A simple command is a sequence of optional parameter assignments followed by blank-separated words, with optional redirections interspersed. For a description of assignment, see the beginning of Parameters.
The first word is the command to be executed, and the remaining words, if any, are arguments to the command. If a command name is given, the parameter assignments modify the environment of the command when it is executed. The value of a simple command is its exit status, or 128 plus the signal number if terminated by a signal. For example,
echo foo
is a simple command with arguments.
A pipeline is either a simple command, or a sequence of two or more
simple commands where each command is separated from the next by ‘|
’
or ‘|&
’. Where commands are separated by ‘|
’, the standard
output of the first command is connected to the
standard input of the next. ‘|&
’ is shorthand for ‘2>&1 |
’, which
connects both the standard output and the standard error of the
command to the standard input of the next. The value of a pipeline
is the value of the last command, unless the pipeline is preceded by
‘!
’ in which case the value is the logical inverse of the value of the
last command.
For example,
echo foo | sed 's/foo/bar/'
is a pipeline, where the output (‘foo
’ plus a newline) of the first
command will be passed to the input of the second.

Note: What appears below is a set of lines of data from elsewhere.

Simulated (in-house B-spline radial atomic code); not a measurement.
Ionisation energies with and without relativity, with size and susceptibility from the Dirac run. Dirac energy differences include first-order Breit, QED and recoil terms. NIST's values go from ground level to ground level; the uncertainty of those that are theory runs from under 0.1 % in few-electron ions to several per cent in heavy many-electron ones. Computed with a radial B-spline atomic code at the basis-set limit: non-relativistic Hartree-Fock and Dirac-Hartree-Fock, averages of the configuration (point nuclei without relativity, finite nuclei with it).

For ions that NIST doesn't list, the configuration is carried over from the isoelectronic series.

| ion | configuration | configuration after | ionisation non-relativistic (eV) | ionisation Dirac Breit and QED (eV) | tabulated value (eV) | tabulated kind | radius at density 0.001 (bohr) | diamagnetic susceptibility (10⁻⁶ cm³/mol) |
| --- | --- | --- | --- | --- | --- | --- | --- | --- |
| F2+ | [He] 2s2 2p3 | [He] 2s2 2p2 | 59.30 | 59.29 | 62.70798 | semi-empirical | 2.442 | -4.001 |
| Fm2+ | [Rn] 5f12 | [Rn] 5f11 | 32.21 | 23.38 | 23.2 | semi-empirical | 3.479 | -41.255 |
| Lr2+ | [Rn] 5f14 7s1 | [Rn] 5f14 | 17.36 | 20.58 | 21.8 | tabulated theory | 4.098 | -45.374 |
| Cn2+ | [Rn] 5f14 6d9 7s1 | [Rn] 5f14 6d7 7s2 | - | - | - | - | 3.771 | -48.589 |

If a pipeline is preceded by ‘coproc
’, it is executed as a coprocess;
a two-way pipe is established between it and the parent shell. The
shell can read from or write to the coprocess by means of the ‘>&p
’
and ‘<&p
’ redirection operators or with ‘print -p
’ and ‘read -p
’.
A pipeline cannot be preceded by both ‘coproc
’ and ‘!
’.
If job control is active, the coprocess can be treated in other than input
and output as an ordinary background job.
A sublist is either a single pipeline, or a sequence of two or more
pipelines separated by ‘&&
’ or ‘||
’. If two pipelines are separated
by ‘&&
’, the second pipeline is executed only if the first succeeds
(returns a zero status). If two pipelines are separated by ‘||
’, the
second is executed only if the first fails (returns a nonzero status).
Both operators have equal precedence and are left associative.
The value of the sublist is the value of the last pipeline executed.
For example,
dmesg | grep panic && print yes
is a sublist consisting of two pipelines, the second just a simple command
which will be executed if and only if the grep
command returns a zero
status. If it does not, the value of the sublist is that return status, else
it is the status returned by the print
(almost certainly zero).
A list is a sequence of zero or more sublists, in which each sublist
is terminated by ‘;
’, ‘&
’, ‘&|
’, ‘&!
’, or a newline.
This terminator
may optionally be omitted from the last sublist in the list when the
list appears as a complex command inside ‘(
...)
’
or ‘{
...}
’. When a
sublist is terminated by ‘;
’ or newline, the shell waits for it to
finish before executing the next sublist. If a sublist is terminated
by a ‘&
’, ‘&|
’, or ‘&!
’,
the shell executes the last pipeline in it in the background, and
does not wait for it to finish (note the difference from other shells
which execute the whole sublist in the background).
A backgrounded pipeline returns a status of zero.
More generally, a list can be seen as a set of any shell commands whatsoever, including the complex commands below; this is implied wherever the word ‘list’ appears in later descriptions. For example, the commands in a shell function form a special sort of list.